What is the error then in the composite Simpson’s 1/3rd rule for \(\displaystyle \int_{a}^{b}{f(x){dx}}\)?
\[E_{t} = - \frac{(b - a)^{5}}{180n^{4}}{\overline{f}}^{\ (4)}\]
where
\[{\bar{f}}^{(4)} = \frac{\displaystyle \sum_{i = 1}^{\displaystyle \frac{n}{2}}{f^{(4)}(\zeta_{i})}}{\displaystyle \frac{n}{2}}\]
\[n =\text{number of segments}\]
Learning Objectives
After successful completion of this lesson, you should be able to:
1) derive the formula for the true error in the composite (also called multiple-segment) Simpson’s 1/3 rule of integration.
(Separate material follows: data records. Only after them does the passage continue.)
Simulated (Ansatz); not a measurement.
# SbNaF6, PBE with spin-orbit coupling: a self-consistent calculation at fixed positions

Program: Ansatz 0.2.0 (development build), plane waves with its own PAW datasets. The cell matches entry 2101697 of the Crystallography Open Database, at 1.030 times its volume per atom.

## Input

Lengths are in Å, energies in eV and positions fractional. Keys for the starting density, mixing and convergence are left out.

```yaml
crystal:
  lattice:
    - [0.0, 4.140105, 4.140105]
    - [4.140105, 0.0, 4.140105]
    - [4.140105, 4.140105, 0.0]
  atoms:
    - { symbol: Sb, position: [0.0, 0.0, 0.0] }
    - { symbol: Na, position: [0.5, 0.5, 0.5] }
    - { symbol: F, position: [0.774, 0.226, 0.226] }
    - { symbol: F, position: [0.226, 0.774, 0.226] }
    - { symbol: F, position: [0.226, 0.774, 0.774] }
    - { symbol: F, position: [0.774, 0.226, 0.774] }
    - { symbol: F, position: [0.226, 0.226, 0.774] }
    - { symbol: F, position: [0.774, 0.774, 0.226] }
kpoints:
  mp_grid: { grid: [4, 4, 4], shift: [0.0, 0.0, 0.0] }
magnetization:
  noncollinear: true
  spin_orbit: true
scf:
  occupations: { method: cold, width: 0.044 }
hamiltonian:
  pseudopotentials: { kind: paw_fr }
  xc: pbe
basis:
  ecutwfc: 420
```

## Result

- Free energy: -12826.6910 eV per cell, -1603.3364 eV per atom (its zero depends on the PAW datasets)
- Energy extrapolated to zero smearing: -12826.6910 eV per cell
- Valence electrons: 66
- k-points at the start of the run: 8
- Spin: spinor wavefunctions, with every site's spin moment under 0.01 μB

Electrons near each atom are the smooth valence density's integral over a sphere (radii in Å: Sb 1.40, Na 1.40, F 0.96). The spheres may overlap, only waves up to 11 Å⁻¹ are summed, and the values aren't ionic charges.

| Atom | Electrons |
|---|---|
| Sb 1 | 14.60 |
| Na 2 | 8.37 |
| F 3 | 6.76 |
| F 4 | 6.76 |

True Error in Composite Simpson’s 1/3 rule
The true error in a single application of Simpson’s 1/3rd Rule is given by
\[E_{t}=-\frac{(b-a)^{5}}{2880} f^{(4)}(\zeta), a<\zeta<b\]
The \(f^{(4)}\) in the true error expression stands for the fourth derivative of the function
In composite Simpson’s 1/3 rule, the error is the sum of the errors in each application of Simpson’s 1/3 rule. The error in the n segments Simpson’s 1/3rd Rule is given by
\[\begin{split} E_{1} &= - \frac{(x_{2} - x_{0})^{5}}{2880}f^{(4)}(\zeta_{1}),x_{0} < \zeta_{1} < x_{2}\\ &= - \frac{h^{5}}{90}f^{(4)}(\zeta_{1})\\ E_{2} &= - \frac{(x_{4} - x_{2})^{5}}{2880}f^{(4)}(\zeta_{2}),x_{2} < \zeta_{2} < x_{4}\\ &=-\frac{h^{5}}{90} f^{(4)}\left(\zeta_{2}\right)\\ &\ \ \ \ \ \ \ \ \ \vdots \\ E_{i} &=-\frac{\left(x_{2 i}-x_{2(i-1)}\right)^{5}}{2880} f^{(4)}\left(\zeta_{i}\right), \quad x_{2(i-1)}<\zeta_{i}<x_{2 i}\\ &=-\frac{h^{5}}{90} f^{(4)}\left(\zeta_{i}\right) \\ & \ \ \ \ \ \ \ \ \ \vdots \\ E_{\frac{n}{2}-1} &=-\frac{\left(x_{n-2}-x_{n-4}\right)^{5}}{2880} f^{(4)}\left(\zeta_{\frac{n}{2}-1}\right), x_{n-4}<\zeta_{\frac{n}{2}-1}<x_{n-2}\\ &=-\frac{h^{5}}{90} f^{(4)}\left(\zeta_{\frac{n}{2}-1}\right) \\ E_{\frac{n}{2}} &= - \frac{(x_{n} - x_{n - 2})^{5}}{2880}f^{(4)}\left( \zeta_{\frac{n}{2}} \right),x_{n - 2} < \zeta_{\frac{n}{2}} < x_{n} \end{split}\]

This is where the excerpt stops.